/anonymize.rb

A script to anonymize names in a text file.

Primary LanguageRubyMIT LicenseMIT

anonymize.rb

A script to anonymize names in a text file.

For instance, suppose you are writing a case study and you don't want to shame the innocent or give publicity to the guilty. But you don't want to have to remember pseudonyms while you are writing the document. All you need to do is wrap names you want to anonymize in double curly brackets:

And then {{Jon}} made the most embarrassing mistake imaginable.

If you save that case study in a file named case_study.md, you can anonymize it thusly:

$ anonymize.rb case_study.md
And then Filiberto made the most embarrassing mistake imaginable.

If you later write:

{{Jon}} was quite relieved that nobody blamed him for his mistake.

It will be anonymized as:

Filberto was quite relieved that nobody blamed him for his mistake.

That way you don't need to memorize Jon => Filberto when writing since anonymize.rb keeps track for you. Of course, it might not be Filberto next time you run it. Maybe you'll end up substituting Yung for {{Jon}} next time.

The script can also work with first and last names if you use an underscore:

It's a good thing {{Jon_Ericson}} doesn't use his full name.

If {{Jon}}has already been defined, the script will make the same substitution for the first name and create a new substitution for {{Ericson}}. This may or may not be what you want. If you want to differentiate two people who happen to have the same name, you can add a number or other distinguishing feature:

{{Jon1}} hoped he wouldn't get dragged into this mess.

Saving and loading substitutions

Getting a random substitution every time stops being fun after awhile. Sometimes you want stability. It also can be handy to have a list of substitutions if you need to decode the anonymized document. The script can --save the substitutions as a Ruby hash:

$ anonymize.rb case_study.md -s substitutions.rb

Next time you run the script, --load and reuse the substitutions:

$ anonymize.rb case_study.md -l substitutions.rb

Since you probably want to both load and save substitutions at the same time, you could use both options or the --cache option:

$ anonymize.rb case_study.md -l substitutions.rb -s substitutions.rb
$ anonymize.rb case_study.md -c substitutions.rb

Both commands are exactly the same.

Using rare or common names

The script uses the Namey gem to pick a random name from the US Census Bureau database. Some of those names are a little unusual. So you can specify just the --common names:

$ anonymize.rb case_study.md --common

Alternatively, you can select --rare names.

Oddities

Probably the biggest oddity is that the new names won't have the same gender associations as the originals. This can make reading more difficult. I personally prefer to use "they" and "them" for all pronouns when the names are going to be anonymized. That way the pronouns work out whatever the name. But it might be preferable to assign gender to each name.
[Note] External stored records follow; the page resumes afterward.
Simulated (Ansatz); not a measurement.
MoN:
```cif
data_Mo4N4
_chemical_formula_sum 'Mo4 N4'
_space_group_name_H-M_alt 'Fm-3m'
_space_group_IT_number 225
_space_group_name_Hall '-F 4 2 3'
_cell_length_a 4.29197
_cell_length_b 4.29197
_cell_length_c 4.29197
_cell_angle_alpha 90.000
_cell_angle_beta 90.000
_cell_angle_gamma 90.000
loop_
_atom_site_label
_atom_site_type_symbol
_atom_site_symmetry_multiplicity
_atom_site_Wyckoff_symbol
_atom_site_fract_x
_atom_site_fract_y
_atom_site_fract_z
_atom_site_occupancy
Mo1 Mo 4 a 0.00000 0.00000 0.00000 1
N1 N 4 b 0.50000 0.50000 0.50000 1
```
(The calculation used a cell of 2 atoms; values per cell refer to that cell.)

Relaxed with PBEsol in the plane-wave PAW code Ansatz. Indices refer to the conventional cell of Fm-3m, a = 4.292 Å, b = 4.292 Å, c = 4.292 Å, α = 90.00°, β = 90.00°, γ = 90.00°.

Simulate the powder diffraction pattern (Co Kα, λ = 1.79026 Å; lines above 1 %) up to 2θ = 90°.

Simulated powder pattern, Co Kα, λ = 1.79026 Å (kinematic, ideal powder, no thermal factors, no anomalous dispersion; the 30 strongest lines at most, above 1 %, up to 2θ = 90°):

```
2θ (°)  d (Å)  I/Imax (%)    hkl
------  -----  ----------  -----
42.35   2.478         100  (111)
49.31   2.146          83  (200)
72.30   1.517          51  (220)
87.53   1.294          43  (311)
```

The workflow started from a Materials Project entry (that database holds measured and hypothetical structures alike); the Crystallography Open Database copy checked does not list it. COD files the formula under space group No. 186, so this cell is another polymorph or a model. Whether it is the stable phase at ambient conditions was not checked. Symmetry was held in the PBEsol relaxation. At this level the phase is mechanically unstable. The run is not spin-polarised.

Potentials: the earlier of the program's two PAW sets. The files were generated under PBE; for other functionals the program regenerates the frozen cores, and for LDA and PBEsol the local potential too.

While Namey does provide a way to select names that are commonly male or commonly female in the data, this script doesn't support a way to assign gender. It's more a practical consideration than a political one; I don't want to invent a new syntax for it. There's also the issue that the data isn't exactly binary. For instance John is #2 on the male list (3.271%) and #819 on the female list (0.012%). So if someone is named John, you can reasonably guess they are a man, but you can't rule out they are a woman.

If sticking to one gender is important to you, I recommend using the --cache option and manually editing the substitutions file to your liking.

Namey tries to fix the capitalization of names. Since the census bureau encoded all the names in ALL CAPS, it munged names like McMasters and O'Brien.